ABC journalist Tracey Holmes has announced that she will be leaving the public broadcaster at the end of next month.
“Paris 2024 beckons. It will be my 14th Olympic Games as a journalist/reporter/broadcaster. This coming Olympics though, it will not be for the ABC since I have resigned and will finish on November 30,” Holmes wrote on social media over the weekend.
“Thanks to colleagues, listeners, viewers, readers, critics and most importantly, those who always gave their time to both celebrate sports role in society and discuss the ways of turning the negatives into the positives.”
Holmes indicated that there would still be a lot to come from her in the future, finishing off by saying that “to channel a former governor of California in his former life as The Terminator, ‘I’ll be back’, that’s a promise.”
The first public acknowledgement of the news came via socials, as Holmes didn’t even share the news with the listeners to her ABC podcast The Ticket – with the latest episode dropping just hours before her social media post.
There is no indication yet whether or not the weekly sports podcast will continue with or without her.
Holmes joined the ABC in 1989, working as a broadcast trainee. She eventually became the host of Grandstand, making her Australia’s first female host of a national sports program.
Earlier in 2023, she was awarded the Australian Sports Commission’s Lifetime Achievement Award, with the peak body calling her one of the most “influential sports broadcasters” in the country.

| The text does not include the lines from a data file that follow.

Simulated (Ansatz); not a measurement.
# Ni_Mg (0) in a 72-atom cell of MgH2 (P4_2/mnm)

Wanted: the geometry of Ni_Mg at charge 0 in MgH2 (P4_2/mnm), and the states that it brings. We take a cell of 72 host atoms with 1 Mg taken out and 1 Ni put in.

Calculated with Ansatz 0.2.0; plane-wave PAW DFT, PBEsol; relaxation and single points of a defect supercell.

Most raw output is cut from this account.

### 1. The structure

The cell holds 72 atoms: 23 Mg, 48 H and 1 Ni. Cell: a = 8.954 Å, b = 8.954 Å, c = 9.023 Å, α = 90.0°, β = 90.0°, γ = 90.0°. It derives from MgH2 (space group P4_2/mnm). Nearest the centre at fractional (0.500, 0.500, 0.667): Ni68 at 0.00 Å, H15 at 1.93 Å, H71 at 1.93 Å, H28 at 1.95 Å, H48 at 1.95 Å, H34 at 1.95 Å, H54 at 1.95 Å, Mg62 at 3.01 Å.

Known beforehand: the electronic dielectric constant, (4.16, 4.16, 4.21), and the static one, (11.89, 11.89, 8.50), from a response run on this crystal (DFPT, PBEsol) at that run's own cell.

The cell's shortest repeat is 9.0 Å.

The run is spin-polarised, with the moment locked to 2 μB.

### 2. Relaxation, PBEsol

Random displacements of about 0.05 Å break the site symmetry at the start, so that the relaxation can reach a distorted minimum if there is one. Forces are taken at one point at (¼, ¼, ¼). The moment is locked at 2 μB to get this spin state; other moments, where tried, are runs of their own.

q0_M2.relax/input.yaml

Holmes’ resignation comes five months after her partner, Stan Grant, announced that he would be stepping down as host of the ABC’s Q+A, citing racial abuse that he had been on the receiving end of after the coronation of King Charles III. He later announced that the decision was permanent, leaving journalism for a new role as the inaugural Director of the Constructive Institute Asia Pacific in the Faculty of Arts at Monash University.